As a New York resident, you may have a significant art collection, and an art collection of that nature can often times be both a major part of your life and a valuable group of assets. And during a divorce, an art collection will be under the microscope.
Safeguarding your art collection during the end of your marriage may not be easy to accomplish. But there are certain things you can keep in mind in protecting your art collection to the best of your ability.
Prevention is the best way to protect your art collection
As with many aspects of protecting your assets in the event of a divorce, your best approach is a preventative one. Specifically, a prenuptial agreement can ensure that your art collection isn’t on the table when you divide assets during divorce proceedings.
A prenup for art assets works very similarly to most other types of major assets. But keep in mind that it’s possible to structure a prenup so that art items you acquire during the marriage are protected in the same manner as art you owned prior to the marriage.
Protecting your collection during the divorce
Even if you didn’t get a prenup dealing with your art collection, there are ways you can minimize the risk your collection is exposed to during a divorce. One of the biggest ways is by cataloging your collection carefully. You should be able to present an account of any artwork you had obtained prior to the marriage, as the court may look on those pieces in a different way than those you acquired during the marriage.

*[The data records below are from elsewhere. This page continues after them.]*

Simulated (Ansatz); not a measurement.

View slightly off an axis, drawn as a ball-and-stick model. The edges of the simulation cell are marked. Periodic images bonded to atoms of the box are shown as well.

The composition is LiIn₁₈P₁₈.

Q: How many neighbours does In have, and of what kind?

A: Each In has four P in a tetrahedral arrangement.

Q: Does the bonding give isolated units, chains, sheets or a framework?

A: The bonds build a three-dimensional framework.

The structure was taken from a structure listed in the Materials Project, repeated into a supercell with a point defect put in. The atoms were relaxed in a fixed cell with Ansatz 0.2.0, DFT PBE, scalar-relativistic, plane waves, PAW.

Beyond that, keep in mind that the courts will tend to treat art collections strictly by their monetary value, with little regard for sentimental or personal feelings associated with them.
If you own artwork with great personal meaning, it may be necessary to bargain other martial assets in order to make sure you’re able to keep as much of your art collection as possible.
As a general rule, art collections will be treated by the courts in a similar fashion to other significant assets. Protect your art collection like you would any other high-value property.